In a discussion paper floated on its website, Sebi said, "In order to have an efficient market, it is essential that all relevant information which has an impact on the price of the shares of a company is promptly disseminated to the market. The listing agreement with the stock exchanges (SEs) and Sebi Insider Trading Regulations require the company to make continuous and prompt dissemination of the price sensitive information to the market, stock exchanges and other print and electronic media.
The directors and officers of the company, being insiders, have access to the unpublished price-sensitive information. The dealing in shares by major shareholders itself is price sensitive information and therefore, Regulation 13 of Sebi (Prohibition of Insider Trading) Regulations, 1992 requires that these entities shall disseminate information about their dealing in the shares of the company on crossing certain threshold limit prescribed in the regulations to the company. The SEs in turn disseminates the same to the market through electronic notices to its members and also displays the same on its website."

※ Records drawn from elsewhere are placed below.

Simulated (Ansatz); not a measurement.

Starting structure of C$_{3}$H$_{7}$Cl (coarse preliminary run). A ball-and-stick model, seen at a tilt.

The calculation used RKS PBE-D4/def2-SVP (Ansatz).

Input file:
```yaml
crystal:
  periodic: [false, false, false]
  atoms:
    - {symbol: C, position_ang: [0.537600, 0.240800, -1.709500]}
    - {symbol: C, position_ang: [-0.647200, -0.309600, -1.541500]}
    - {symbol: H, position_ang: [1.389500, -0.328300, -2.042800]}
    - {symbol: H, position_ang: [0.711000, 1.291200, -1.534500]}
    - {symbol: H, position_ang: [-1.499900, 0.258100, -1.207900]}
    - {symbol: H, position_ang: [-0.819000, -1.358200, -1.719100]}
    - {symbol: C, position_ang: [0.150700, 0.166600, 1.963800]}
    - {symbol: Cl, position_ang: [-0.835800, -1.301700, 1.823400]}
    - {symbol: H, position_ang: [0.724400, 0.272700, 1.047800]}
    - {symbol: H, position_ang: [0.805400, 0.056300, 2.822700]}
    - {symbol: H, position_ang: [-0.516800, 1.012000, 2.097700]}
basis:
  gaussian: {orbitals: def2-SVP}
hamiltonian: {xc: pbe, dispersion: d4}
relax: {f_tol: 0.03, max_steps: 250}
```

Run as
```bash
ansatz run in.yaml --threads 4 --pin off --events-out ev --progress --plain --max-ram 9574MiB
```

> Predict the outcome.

Under the present Sebi Insider Trading Regulations, the shareholder, director, or officer of a listed company is required to disclose to the company information regarding the shareholding within four working days of receipt of intimation of allotment of shares or the acquisition or sale of shares or of becoming the director or officer of the said company, as the case may be.
The company in turn is required to disclose this to the SEs, on which the company is listed, within five days. Thus, on occasion, a total of nine days may pass before price sensitive information is disseminated to the public. The rationale for the said disclosure is diluted over the nine days period provided for it, Sebi said.